Stock traders are looking at a higher open after U.S. and Pakistanti officials over the weekend announced the capture of the third-ranking officer in the al-Qaeda terror network and self-confessed planner of the Sept. 11 attacks.
Also, U.N. inspectors confirmed Saturday that Iraq began complying with a mandate by destroying four Al Samoud 2 missiles, setting a timetable for further dismantling.
S&P futures (sp03h) are gaining 7.10 points to 848, NASDAQ futures (nd03h) are higher by 7.00 points at 1,107.50, while Dow futures (dj03h) are up 35 points at 7,955.
Fair value for the S&P 500 today is $-0.18. HL Camp & Company has their computers set for program buying at $0.66 and set for program selling at $-1.66. Fair value for the NASDAQ-100 today is $0.84.

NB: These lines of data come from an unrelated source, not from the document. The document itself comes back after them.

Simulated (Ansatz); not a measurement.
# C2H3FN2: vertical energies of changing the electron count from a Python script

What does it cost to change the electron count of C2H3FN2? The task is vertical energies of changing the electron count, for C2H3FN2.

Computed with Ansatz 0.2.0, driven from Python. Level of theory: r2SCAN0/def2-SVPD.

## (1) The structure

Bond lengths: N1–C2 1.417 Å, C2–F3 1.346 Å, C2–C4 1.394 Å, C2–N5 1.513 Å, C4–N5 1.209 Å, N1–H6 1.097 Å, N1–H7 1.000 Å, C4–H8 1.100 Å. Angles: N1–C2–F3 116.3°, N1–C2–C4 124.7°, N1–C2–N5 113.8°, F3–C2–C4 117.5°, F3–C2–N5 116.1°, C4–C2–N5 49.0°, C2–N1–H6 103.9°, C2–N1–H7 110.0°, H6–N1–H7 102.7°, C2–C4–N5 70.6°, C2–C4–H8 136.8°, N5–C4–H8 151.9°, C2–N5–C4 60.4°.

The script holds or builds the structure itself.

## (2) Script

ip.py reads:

Treasuries are seeing fractional selling across the major maturities this morning with the March 10-year Treasury futures (ty03h) $116'215 -0.03% lower, while the benchmark bond's YIELD ($TNX.X) edges up at 3.697%, from Friday's closing YIELD of 3.696%.
In this weekend's Ask the Analyst column, we address a trader's question regarding a "triangle" formation developing in the S&P 500 (SPX.X), and there looks to be some similarity in various indicators as that found in April of 2001. Traders and investors might find that article helpful in coming sessions.
Economic data released this morning showed consumers were frugal in January as personal spending rose a modest 0.3%, which was slightly above economist's forecast for a 0.2% increase. Nominal spending (inflation adjusted dollars) fell 0.1% and was just the second time in the past 14 months that inflation-adjusted spending had declined.
Meanwhile, incomes rose 0.3%, which was slightly below forecast for a 0.4% gain, while real disposable incomes grew 0.2% in January.
In December, real spending rose 0.9%. Incomes grew a revised 0.3%, while real disposable incomes increased a revised 0.3%.
Consumer spending remains a key variable in the economic outlook. Policymakers are counting on consumer spending to remain healthy until business spending can fully revive. However, income growth has been slowing. Spending increases have been sporadic, with consumers preferring to save or pay down debt unless they see a good bargain.
In January, the personal savings rate rose to 4.3% from 3.9%.
Shares of Intel (NASDAQ:INTC) $17.26 are edging lower by 11 cents at $17.15 and hold this morning's top spot among most actively traded in the pre-market.
Analysts continue to weigh in ahead of the chipmaker's key march 6 update to the markets on its March quarter. Something of a consensus appears to be emerging that Intel will tighten its forecast for sales for March by bringing up the lower end of its estimate range.
Merrill Lynch, SG Cowen and UBS Warburg each commented on expectations for March 6, with Warburg saying it sees Intel likely "to maintain the original guidance for the March quarter of $6.5-7.0 billion or slightly increase the bottom end of the range, effectively increasing the midpoint of revenue guidance to $6.80 billion from $6.75 billion. Merrill expects the mid-point to remain unchanged at $6.75 billion.
SG Cowen said it anticipates "Intel may slightly raise the low end of its revenue guidance range." The broker is expecting $6.85 billion in first quarter revenue, down 4% from the December quarter.
"Visibility remains very limited, however, and with Intel's returns and growth rates below historic levels, and valuations above historical levels, we believe the upside in the stock is limited until there are clear signs of a major corporate PC upgrade cycle," SG Cowen added.
In early chip news, worldwide sales of semiconductors totaled $12.2 billion in January, down 2.4 percent from December, but up 22 percent from the same period a year ago, according to the Semiconductor Industry Association (SIA).
The chip industry tracker said it projects "double-digit" percentage sales growth in 2003, helped by a recovery in information technology spending, continued strength in the wireless market and the emergence of new sectors such as broadband networks. SIA said IT spending is forecasted to increase 4 to 7% in 2003 and PC sales are expected to rise 10 to 14%.